Bad faith And Factual Position
An insurer’s defense “going far enough to show reasonable and probable cause for making it” vindicates the good faith of the insurer and precludes a finding of bad faith. The facts must, however, be “in genuine conflict” for the insurance company to be released from bad faith as a matter of law. Indeed, when faced with conflicting facts, the court’s duty is to “carefully scrutinize” those facts to preclude the insurance company from relying on “fanciful allegations of factual conflict to delay or avoid legitimate claims payment.”
Cincinnati Ins. Co. v. Kastner
In Cincinnati Ins. Co. v. Kastner, the insureds filed suit to recover benefits under their homeowner’s policy following a burglary. The insurer’s refusal to pay was based, in part, on the fact that there had been no forced entry and that the insureds’ accounts of the missing items and of the location of the keys to the deadbolt doors were somewhat inconsistent. However, the inconsistencies in the insured’s stories were minor, and there was ample evidence tending to point to a burglary (access from the townhouse next door was relatively easy, the insureds’ neighbor had seen a stranger in the
courtyard of the townhouse on the afternoon of the burglary, the townhouse was for sale and various people, including the movers, had recently been allowed access to the house).
There was no evidence that the insureds had facilitated or staged the burglary nor evidence that the insureds were in possession of the items they claimed had been stolen. Thus, the insurer’s rationale for its denial supported a claim for bad faith in the trial court, and the Court of Appeals affirmed the award of bad-faith damages.
Where the insurance company’s investigation reasonably indicates that the insured’s loss may have lead to no monetary damages whatsoever, there is no bad faith as a matter of law.

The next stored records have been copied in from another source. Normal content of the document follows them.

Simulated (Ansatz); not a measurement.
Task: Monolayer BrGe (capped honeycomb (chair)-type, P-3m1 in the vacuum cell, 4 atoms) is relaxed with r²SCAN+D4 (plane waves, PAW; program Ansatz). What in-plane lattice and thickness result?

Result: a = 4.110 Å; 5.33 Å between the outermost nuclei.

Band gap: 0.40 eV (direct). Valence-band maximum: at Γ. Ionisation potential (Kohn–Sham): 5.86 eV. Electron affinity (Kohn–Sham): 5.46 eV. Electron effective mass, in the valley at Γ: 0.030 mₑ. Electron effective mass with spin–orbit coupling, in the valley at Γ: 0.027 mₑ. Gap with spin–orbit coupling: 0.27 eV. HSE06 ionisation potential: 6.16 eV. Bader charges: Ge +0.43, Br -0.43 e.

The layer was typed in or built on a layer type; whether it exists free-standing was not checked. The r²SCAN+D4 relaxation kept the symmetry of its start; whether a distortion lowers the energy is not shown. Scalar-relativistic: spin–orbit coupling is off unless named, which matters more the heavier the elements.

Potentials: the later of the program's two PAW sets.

Lawyers Title Ins. Corp. v. Griffin
Lawyers Title Ins. Corp. v. Griffin involved a title insurance policy. The insured made a claim for a loss of an easement insured under the policy and the insurer denied coverage, arguing that the easement had no monetary value. Although the insurance company’s factual position was rejected by the trier of fact, the court ruled that there was sufficient evidence of the insurer’s factual position (though ultimately rejected) to defeat bad faith as a matter of law. A factual dispute, however, “must be reasonable under the circumstances presented in the case.”
No bad faith where insurer has a reasonable ground to contest the claim, even though the insurer may have been wrong. Penalties for bad faith are not authorized under O.C.G.A. § 33-4-6 if the insurance company has a sufficiently reasonable ground to contest the claim.
Guideone Life Ins. v. Ward
In Guideone Life Ins. v. Ward, a widow sued to collect benefits under her husband’s life insurance policy. The husband had failed to pay his premium on its due date and died outside the grace period. Other evidence revealed, however, that the husband had overpaid his premium during the life of the policy. Thus, there was a fact issue as to whether the overpayments kept the policy in force beyond the grace period to include the time of death. Although the Court of Appeals remanded for determination of the coverage issue, the court ruled that the husband’s failure to pay the premium constituted a reasonable ground to contest coverage, precluding bad faith as a matter of law.